Chapter four begins with Badiou’s argument that in Deleuze the two ‘nominal’ names of Being (actual and virtual) express the deployment of the One or univocal Being. The virtual is the ground of the actual. This was called into question in order to bring into play the actual processes that Deleuze seems to talk about. It was argued that the clear-confused seems to refer to individuation and the distinct-obscure to Ideas. These two extremes in Deleuze’s system – ideal and material – demand our attention. If you start with one extreme, as Badiou does and emphasises this through his focus on Deleuze’s structuralism, isn’t there a need to see if the other extreme fits in? If Deleuze’s system fails it is because he can’t fit in or hold everything together in a meaningful way. The difference between the two extremes is to be internal to the system. Badiou talks about the need for internal difference to operate but then to neglect it when collapsing the actual into the virtual in his reading of Deleuze. We have different parts of Deleuze work, even parts of the same book as we see in ‘Difference and Repetition’, threatening to go off in different directions. How does the empty square relate to the problem of individuation? The presentation used in the figure of the fractured self, as Deleuze develops it, has as three aspects: ‘I think’, ‘I am’ and time. Isn’t this the expression of Ideas and individuation respectively (in 'I think and 'I am' respectively), pure thought thinking itself and the material individuating itself whilst being related by the pure form of time?
Badiou describes Deleuze’s use of musical order as a metaphor at page 44, as he did with his use of maths in chapter 1. This seems to go against the notion that the music we write is pure production expressing itself, as with ‘I think’ and ‘I am’ as they emerge as aspects of the fractured self.
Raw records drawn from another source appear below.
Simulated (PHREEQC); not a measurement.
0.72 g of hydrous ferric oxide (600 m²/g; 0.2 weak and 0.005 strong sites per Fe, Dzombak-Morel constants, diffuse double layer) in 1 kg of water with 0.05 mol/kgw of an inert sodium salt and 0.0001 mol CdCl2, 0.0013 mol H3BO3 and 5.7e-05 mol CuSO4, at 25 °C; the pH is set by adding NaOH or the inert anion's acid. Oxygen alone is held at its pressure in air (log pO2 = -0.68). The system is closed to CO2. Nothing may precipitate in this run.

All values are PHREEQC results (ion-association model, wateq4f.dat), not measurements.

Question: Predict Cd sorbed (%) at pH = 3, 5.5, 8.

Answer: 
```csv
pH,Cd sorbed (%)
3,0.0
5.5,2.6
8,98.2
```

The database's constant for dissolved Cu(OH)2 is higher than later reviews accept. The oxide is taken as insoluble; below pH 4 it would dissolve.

The presentation then took a critical stance towards Badiou’s assessment at page 45 that Deleuze is a classical philosopher – because the multiple needs a rigorous determination of Being as One - and so ‘does not submit to the critical injunctions of Kant.’ While Deleuze is highly critical of Kant for messing up the production mechanism he had discovered, Badiou’s statement needs to be questioned. Kant is seen by Deleuze as projecting products into the production, the empirical into the transcendental. He wants production to be pure, free of the Image of Thought or what is produced and then is taken as fixed and given. Yet Deleuze seems to value critique insofar as it seeks to keep the transcendental pure. This is a highly positive critical injunction if we don’t want the same to return and want to preserve heterogeneity in the production mechanism in order that it not resemble what is produced. Deleuze talks about ‘total critique’ in his ‘Nietzsche and Philosophy’ as a way to complete Kant’s work. Critique then has a role that needs to be explored. What we cannot talk about (theoretically) for Kant still operates in his system – it has practical reality. Deleuze wants to involve production but in a new way and so, like Kant, we must cease one discourse (the theoretical for Kant and the Image of Thought for Deleuze) in order to grasp the transcendental through its own expression (morality in Kant and differenciation in Deleuze).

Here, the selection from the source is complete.